Best Hammer Drills

Best Hammer Drill

For those seeking the ideal power tool to easily tackle a range of drilling tasks, the search for the best hammer drills ends here. Welcome to our guide, where we’ve researched and tested the top contenders in the hammer drill market.

From masonry projects such as drilling cement to home renovations and everything in between, these versatile tools are essential for achieving professional results.

The buying guide below includes our shortlist picks after running each drill through standardized testing in the DIY Gear Reviews lab. We include results from those tests here and within our hammer drill reviews, which includes additional commentary, test results, and videos to simplify comparing hammer drills. Also check out our global drill rankings to compare key results across the entire test fleet.

Best hammer drill

Ratings methodology
18 models tested

Milwaukee M18 Fuel 2904-20

Milwaukee 2904-20 Angle 5
Drilling speed3
Driving speed3
Bare weight16
Drilling Noise16
Brand Milwaukee
Platform M18 Fuel
Motor Brushless
Speeds 2
Torque in-lbs 1400.0
BPM 33,000.0
Clutch settings 16
Chuck size 1/2"
Same as M18 gen 4 hammer drill


4.67 / 5 ⭐️’s

Recommended configuration


Includes (2) M18 Red Lithium XC 5Ah battery

The Milwaukee M18 Fuel 2904-20 Hammer Drill is one of the best cordless hammer drills tested. It combines all the performance, build quality, and advanced features you’d expect in Milwaukee’s flagship Fuel lineup.

Critically, the 2904-20 aced our drilling speed tests, designed to test each drill’s performance near the top of their range. The 2904-20 has enough muscle to sustain high RPMs under load and blasts chips out of holes to avoid bogging down. Throughout testing, we didn’t encounter a scenario where we needed to drop to the low setting for added torque to finish a drilling job.

The exceptionally high hammering rate, combined with the torque and RPM profile, improves speed significantly when drilling concrete and thick lumber. Setting the 2904-20 to hammer mode improved drilling speed by 25.9%, beating the 20.0% bar we aim for in testing.

The 2904-20 also includes several features that should be standard at this performance tier. There is an auxiliary arm in the box, and it includes Milwaukee’s Autostop technology, both helping to reduce the risk of injury with inevitable bind-ups. Autostop is a kickback control technology that automatically stops the motor when the drill binds.

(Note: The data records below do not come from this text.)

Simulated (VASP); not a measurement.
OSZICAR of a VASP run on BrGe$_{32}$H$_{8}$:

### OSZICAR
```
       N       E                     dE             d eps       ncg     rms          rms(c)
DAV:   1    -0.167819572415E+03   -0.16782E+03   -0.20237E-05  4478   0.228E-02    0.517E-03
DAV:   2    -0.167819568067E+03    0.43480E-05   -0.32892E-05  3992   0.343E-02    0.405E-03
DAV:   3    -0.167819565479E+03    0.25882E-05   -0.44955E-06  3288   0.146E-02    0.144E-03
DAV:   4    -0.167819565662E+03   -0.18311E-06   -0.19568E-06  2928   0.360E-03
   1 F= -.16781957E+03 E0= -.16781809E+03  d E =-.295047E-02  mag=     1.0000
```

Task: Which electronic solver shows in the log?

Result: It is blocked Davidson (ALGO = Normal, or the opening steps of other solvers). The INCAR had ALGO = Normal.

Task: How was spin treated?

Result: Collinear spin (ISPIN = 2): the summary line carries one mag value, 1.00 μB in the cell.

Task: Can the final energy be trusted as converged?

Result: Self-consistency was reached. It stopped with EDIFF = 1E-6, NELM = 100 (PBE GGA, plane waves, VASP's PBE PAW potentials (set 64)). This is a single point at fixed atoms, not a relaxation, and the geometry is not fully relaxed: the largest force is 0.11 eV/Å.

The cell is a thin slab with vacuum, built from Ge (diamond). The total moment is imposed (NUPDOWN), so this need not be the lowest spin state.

Milwaukee 2904-20 Over Rotations Closeup
The Autostop kickback control technology is essential for such a powerful drill and it worked well in our testing to help avoid injury. Credit: Nathan Hamilton

The primary downside is that the 2904-20 is reasonably heavy, common at the high end of  the best cordless drills.

We don’t recommend the 2904-20 for most homeowners since it is overpowered for common uses around the home. A more balanced, user-friendly hammer drill is ideal for weekend warriors. The 2904-20 is most suitable for professionals and prosumers.

Dewalt 20V Max XR DCD805

Dewalt DCD805 Angle 5
Drilling speed2
Driving speed2
TorqueNot ranked
Bare weight13
Drilling Noise17
Brand Dewalt
Platform 20V Max XR
Motor Brushless
Speeds 2
Torque in-lbs Not advertised
BPM 34,000.0
Clutch settings 15
Chuck size 1/2"
Same as DCD805B


4.25 / 5 ⭐️’s

Recommended configuration


Includes (2) Max XR 20V 2Ah battery

Consider the Dewalt 20V Max XR DCD805 Hammer Drill alongside the Milwaukee 2904-20 highlighted above. The DCD805 is the Dewalt hammer drill to buy if you want flagship performance and are committed to the Dewalt 20V Max battery platform.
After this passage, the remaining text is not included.